Depressingly, the gross value of household real estate is up only about $1.4 trillion over the last year despite a 7.3 percent increase in home prices, according to the widely followed Case-Shiller Index. The nation will need to do that well annually for another three years before beleaguered homeowners are back to where they were in 2006 in terms of housing wealth.

Obviously, those lucky or smart enough to be in the stock market have reaped the bulk of wealth gains. These have gone overwhelmingly to the wealthy. According to the New York University economist Edward N. Wolff, corporate stock constitutes just 3.1 percent of the net wealth of the middle class (defined as the middle three wealth quintiles), excluding pension accounts, with two-thirds of their wealth in home equity. (Raw data are from the Federal Reserve’s Survey of Consumer Finances.)
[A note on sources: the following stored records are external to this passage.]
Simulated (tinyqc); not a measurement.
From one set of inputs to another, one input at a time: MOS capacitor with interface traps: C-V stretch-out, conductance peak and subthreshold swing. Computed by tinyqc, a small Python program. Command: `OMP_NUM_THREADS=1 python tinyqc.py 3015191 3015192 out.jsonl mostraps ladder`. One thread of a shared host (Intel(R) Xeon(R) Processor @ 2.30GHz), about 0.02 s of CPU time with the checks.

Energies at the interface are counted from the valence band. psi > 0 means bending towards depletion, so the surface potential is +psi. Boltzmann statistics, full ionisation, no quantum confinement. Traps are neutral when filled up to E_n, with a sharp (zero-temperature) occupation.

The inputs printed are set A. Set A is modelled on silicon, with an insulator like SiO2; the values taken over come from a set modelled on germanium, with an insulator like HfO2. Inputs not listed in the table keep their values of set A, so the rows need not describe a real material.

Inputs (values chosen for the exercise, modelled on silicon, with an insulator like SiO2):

But for the ultrawealthy (defined as the top 1 percent), home equity accounts for only 9.4 percent of their wealth, with stocks accounting for 25.4 percent. The not-quite-rich (defined as the next 19 percent of households below the top 1 percent) are also heavily invested in stocks, which constitute 14.9 percent of their wealth, with 30.1 percent in home equity.

These data have important macroeconomic consequences, because household wealth and its composition affect people’s work, saving and consumption.

According to a generally accepted rule of thumb, consumers spend 3 to 5 cents from every $1 increase in wealth. Thus the $10 trillion decline in household net wealth from 2007 to 2009 took $300 billion to $500 billion in annual spending out of the economy, enough to reduce the gross domestic product by 2.1 percent to 3.5 percent in 2008 and 2009 – more than sufficient to account for the length and depth of the recession.

But recent research suggests that the negative impact of declining wealth may even be greater because people react differently to changes in housing wealth than they do to changes in financial wealth. They also react differently to declines in wealth than they do to increases in wealth.

The latest research – by the economists Karl E. Case, John M. Quigley and Robert J. Shiller – shows a $1 decline in housing wealth reduces consumption by 10 cents per year, whereas a $1 increase in housing wealth raises spending just 3.2 cents. This suggests that homeowners will spend $500 billion less this year than they would if home prices were at their 2006 level.

By contrast, changes in stock-market wealth have a much smaller effect on spending. Consumption rises or falls about 2.5 cents for each $1 change in stock market wealth. Therefore, the $4 trillion increase in financial wealth from 2011 to 2012 will add only about $100 billion to spending this year.

The decline in wealth among those nearing retirement has been especially stressful, with many forced to work years longer than they planned. At the same time, there are fewer job opportunities for those in their 50s and early 60s. This has forced many to burn through savings put aside for retirement faster than they planned, while others will need to save more to compensate for declines in asset values, which will reduce their ability spend even if the housing and stock markets continue to rise.

The decline in wealth may have long-lasting consequences as well, by reducing bequests to the next generation. Given that younger workers are already having a harder time saving and investing than their parents’ generation, in part because of crushing student debts, the depletion of their parents’ wealth could leave many with no inheritances that might have helped fill the gap.

While a rising stock market is good news, its impact is limited because few Americans own much stock. Those who have been lucky enough to benefit are increasing their spending and thus raising economic growth, but there aren’t enough of them. Most Americans need the housing market to rise considerably more before their finances are restored. That will be several more years, even if current positive trends continue.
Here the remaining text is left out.